Friday, October 7, 2011

Wet, Dry, Heavy, Light


Years ago, Mr. Multi (back when he, ahem, actually played poker) used to state that he didn't want to waste any time learning other forms of poker. He said that he would learn Omaha or Stud or Razz after he learned Hold'em, and that working on those games now would just muddy the waters for him mastering Hold'em.

Ignoring for a moment that no one ever truly masters Texas Hold'em, I think ignoring other forms of poker actually handicaps a player. If you and I play heads-up in Hold'em, and we're both equally knowledgeable about the game, but I also am proficient in Omaha and Stud, I will have have an advantage over you. Yes, we both have equally deep understandings of the specific game we're going to play together, but I have a wider understanding of poker in general, which means I will have an edge over you.
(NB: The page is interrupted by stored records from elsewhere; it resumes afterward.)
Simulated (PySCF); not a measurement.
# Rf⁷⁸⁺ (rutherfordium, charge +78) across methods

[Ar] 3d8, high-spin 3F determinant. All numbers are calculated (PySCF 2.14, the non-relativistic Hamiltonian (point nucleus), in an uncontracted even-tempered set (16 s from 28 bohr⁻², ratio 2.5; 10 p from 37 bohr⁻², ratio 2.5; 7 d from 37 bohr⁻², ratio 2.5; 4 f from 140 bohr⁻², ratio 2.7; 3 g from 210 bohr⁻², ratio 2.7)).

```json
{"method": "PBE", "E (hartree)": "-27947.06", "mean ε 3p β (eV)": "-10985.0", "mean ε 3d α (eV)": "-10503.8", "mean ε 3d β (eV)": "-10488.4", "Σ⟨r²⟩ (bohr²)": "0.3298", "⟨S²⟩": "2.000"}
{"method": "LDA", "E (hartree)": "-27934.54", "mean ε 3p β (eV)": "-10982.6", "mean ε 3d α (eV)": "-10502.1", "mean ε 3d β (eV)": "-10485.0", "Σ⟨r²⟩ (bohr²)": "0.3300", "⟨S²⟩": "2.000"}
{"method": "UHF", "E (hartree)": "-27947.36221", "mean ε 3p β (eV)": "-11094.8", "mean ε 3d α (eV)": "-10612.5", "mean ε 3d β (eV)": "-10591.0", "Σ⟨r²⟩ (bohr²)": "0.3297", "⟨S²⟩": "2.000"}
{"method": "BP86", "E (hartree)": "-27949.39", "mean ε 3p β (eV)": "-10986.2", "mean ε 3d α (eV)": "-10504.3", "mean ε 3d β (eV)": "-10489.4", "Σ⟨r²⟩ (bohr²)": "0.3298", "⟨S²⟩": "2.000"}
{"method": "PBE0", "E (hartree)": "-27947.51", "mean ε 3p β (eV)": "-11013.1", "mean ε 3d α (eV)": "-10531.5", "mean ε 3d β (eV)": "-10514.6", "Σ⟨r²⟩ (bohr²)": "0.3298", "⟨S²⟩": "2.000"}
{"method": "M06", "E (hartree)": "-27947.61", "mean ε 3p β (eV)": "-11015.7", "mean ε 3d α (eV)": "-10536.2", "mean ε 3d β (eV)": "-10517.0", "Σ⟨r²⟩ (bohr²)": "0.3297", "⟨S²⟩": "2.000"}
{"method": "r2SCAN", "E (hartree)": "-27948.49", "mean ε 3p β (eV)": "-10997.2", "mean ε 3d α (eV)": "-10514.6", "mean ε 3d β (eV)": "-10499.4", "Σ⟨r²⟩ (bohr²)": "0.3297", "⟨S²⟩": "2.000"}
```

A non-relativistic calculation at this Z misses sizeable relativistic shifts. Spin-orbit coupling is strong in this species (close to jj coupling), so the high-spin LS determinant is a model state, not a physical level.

Studying and playing other forms of poker (for me at least) often results in "a-ha" moments and/or alternate ways of looking at Texas Hold'em that I might not have discovered if I'd been focusing just on Hold'em. Case in point: I watched a pot-limit Omaha (PLO) training video this morning during my cardio/card-io workout. In this 30-minute lesson, I learned a refinement on thinking about board texture that I've never seen in any Hold'em discussion, book, or video. Specifically, the instructor said that in Omaha, advanced players tend to think of flops and board texture in two separate classifications: wet/dry and heavy/light*.

An Omaha wet flop is one in which there are lots of draws possible, such as Q-J-8 two-tone. A dry flop is one in which draws are not likely, for example K-7-3 rainbow.

So far, no big deal, right? The same wet/dry classification could be said about those two board textures in Hold'em.

Yes, but now let's add in the next layer of thinking: are these boards heavy or light?

In simple terms, a "heavy" board is one that is likely to connect with your opponent's range. A "light" board is one that doesn't hit your opponents range.

A flop can therefore be wet+heavy, wet+light, dry+heavy, or dry+light. Said another way, just because a board looks scary, it doesn't necessarily mean that your opponent's range connected to it.

A-ha!

In Omaha, this is pretty powerful stuff**, but it's just as useful in Hold'em. A board of A-J-T sure looks scary, but if your preflop read indicates your opponent mostly likely has a small or middle pair, this board probably didn't connect. I.e., it's a wet+light board, and therefore you can probably bluff into it profitably. On the other hand, if your read says that big cards make up a large part of your opponents range, you're into a wet+heavy situation, and you should probably not bluff.

The Guru used to teach his students that one should be wary of flops that contain J-T. For a beginning student, this is good advice because J-T connects with big cards that opponents are often likely to play. As you advance in your poker education, however, flops that contain J-T might actually offer good bluff and semi-bluff opportunities if it's "light."***

All-in for now...
-Bug
*These are related but independent factors, much like VPIP and PFR are related but independent.
**Because Omaha is a game of the nuts or near-nuts, board texture is even more important to pay attention to than in Hold'em.
***I'm not so sure I like the terms "heavy" and "light." I think better descriptors might be "hard" and "soft," as in: "this flops hits my opponent's range hard." Dunno. In any case the concept is useful, regardless of what it's called...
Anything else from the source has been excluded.